Measuring D1 and L2 cache miss stall cycles

kkrik555 · ‎01-16-2008

I am interested in getting execution time breakdown to cache miss and resource stalls, for Core 2 E6300. I use the following equations:
D1-miss cycles =L1D_REPL * 8 / CPU_CLK_UNHALTED
L2-miss cycles =L2_LINES_IN * 60 / CPU_CLK_UNHALTED
Resource stall cycles = RESOURCE_STALLS / CPU_CLK_UNHALTED
, assuming 8 cycles per D1 miss (overestimate due to OoO execution) and 60 cycles per L2 miss (underestimate, 200 cycles suggested), while sampling frequencies are the same.

In some cases, I get a measured sum of D1-miss and L2-miss cycles greater than resource stall cycles (90% versus 20%), which is unacceptable. Correct me if I am wrong, but resource stalls contain the actual stall cycles for the pipeline, so they should be a super-set of cache miss stall cycles. Out-of-Order execution and non-blocking caches allow parallel cache line fetch, so the finally measured stall cycles dued to cache misses should be fewer than my estimations, but still this affects mostly L1 misses. So, in any case, resource stalls should be higher than cache miss stalls. Note that I run single-threaded applications on data-intensive workloads (TPC-H database benchmark).

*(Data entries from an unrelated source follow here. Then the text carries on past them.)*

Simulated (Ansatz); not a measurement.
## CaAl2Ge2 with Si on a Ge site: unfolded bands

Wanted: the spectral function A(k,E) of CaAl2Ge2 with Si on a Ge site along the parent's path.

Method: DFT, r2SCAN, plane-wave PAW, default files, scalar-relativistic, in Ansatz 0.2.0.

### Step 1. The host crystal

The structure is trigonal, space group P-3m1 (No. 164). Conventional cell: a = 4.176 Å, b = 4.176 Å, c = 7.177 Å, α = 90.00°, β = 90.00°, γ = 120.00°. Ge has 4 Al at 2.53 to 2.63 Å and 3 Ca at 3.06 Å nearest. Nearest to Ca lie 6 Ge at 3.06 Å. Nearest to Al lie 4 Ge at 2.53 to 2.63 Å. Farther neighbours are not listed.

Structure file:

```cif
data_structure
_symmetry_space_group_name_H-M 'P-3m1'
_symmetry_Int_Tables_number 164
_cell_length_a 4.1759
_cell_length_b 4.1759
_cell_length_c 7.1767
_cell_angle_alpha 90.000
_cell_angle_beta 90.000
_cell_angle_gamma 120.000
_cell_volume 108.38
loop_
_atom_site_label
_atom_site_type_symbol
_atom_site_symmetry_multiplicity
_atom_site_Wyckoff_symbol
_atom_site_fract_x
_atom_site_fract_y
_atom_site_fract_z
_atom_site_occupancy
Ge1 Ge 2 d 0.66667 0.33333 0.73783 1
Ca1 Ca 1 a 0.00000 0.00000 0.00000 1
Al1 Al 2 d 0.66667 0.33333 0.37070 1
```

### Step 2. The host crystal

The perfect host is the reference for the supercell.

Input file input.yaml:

Can you help me with the problem in the methodology I have adopted? Thanks.

Thomas_W_Intel · ‎03-14-2008

Hello,

RESOURCE_STALLS count only resource-related stalls, e.g. recovering from a mispredicted branchor the reorder buffer or the reservation station are full.

I think that the event that you are looking for is UOPS_DISPATCHED.NONE.

Best regards

Thomas